Rhode Island, O Rhode Island, How You Have Changed

In the mid-1970s, when I lived in Providence the food wasn't very good. Sure there was great local seafood, especially clams and lobsters, but if you wanted to eat out, your choices were pretty much limited to diner food and Mafia Italian.

To get decent food I traveled to New York to buy ethnic ingredients, read cook books and taught myself how to cook.

Recently I had the chance to return to Rhode Island to write a series of food and travel articles. I spent two weeks traveling around the state, eating in a great variety of settings, from diners and beach-side clam shacks to upscale bistros and fine dining restaurants.

I discovered a lot has changed in Rhode Island. The state is now home to dozens of passionate chefs with incredibly smart palates.

Johanne Killeen and George Germon (Al Forno), Brian Kingsford (Bacaro) Kevin Thiele (One Bellvue in the Hotel Viking), Kyle Ketchum (Spiced Pear in the Chanler Hotel), Champe Spiegle (Persimmon), Matt and Kate Jennings (Farmstead and La Laiterie), Ed Reposa (Thee "Red" Fez), Matt Gennuso (Chez Pascal), Ross Audino (Hotel Manisses), Bruce Tillinghast and Beau Vestal (New Rivers) to name a few.

Whether they're running a 10 or a 50 table restaurant, they want their customers to have the most satisfying experience possible. They care deeply about finding the best ingredients. They are constantly innovating and changing their menus. Good food is taken seriously in Rhode Island.

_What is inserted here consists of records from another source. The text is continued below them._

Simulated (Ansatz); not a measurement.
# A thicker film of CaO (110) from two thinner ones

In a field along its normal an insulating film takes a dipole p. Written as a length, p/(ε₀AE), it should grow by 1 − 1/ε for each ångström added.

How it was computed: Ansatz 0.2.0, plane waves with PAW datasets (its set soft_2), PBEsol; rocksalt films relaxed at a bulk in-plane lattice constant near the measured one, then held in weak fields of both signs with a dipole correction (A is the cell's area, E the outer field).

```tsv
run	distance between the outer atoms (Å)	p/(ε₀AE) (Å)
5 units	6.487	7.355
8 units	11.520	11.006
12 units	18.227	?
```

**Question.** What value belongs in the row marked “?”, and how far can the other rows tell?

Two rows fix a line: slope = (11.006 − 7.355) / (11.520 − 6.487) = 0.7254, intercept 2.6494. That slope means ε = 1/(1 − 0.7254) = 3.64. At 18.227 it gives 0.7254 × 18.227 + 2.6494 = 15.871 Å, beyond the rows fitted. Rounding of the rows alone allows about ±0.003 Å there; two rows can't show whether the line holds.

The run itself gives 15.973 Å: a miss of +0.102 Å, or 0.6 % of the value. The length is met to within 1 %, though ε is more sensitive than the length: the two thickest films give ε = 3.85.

These are chefs with extraordinary energy. Like Derek Wagner, chef/owner of Nick's On Broadway. He is in the kitchen from the breakfast service at 7:00am until the restaurant closes at night. His energy, focus, and attention to details is mesmerizing. His food, delicious.

He is one of many.

The chefs know each other. They eat in one another's restaurants. They share ideas. They shop together. They help one another when needed. This is a community in the best sense of the word.

When I lived in Providence I had to fend for myself and that was good for my cooking. If I lived in Rhode Island today I might not have learned how to cook, but I probably wouldn't miss it. I'd be eating too well to notice.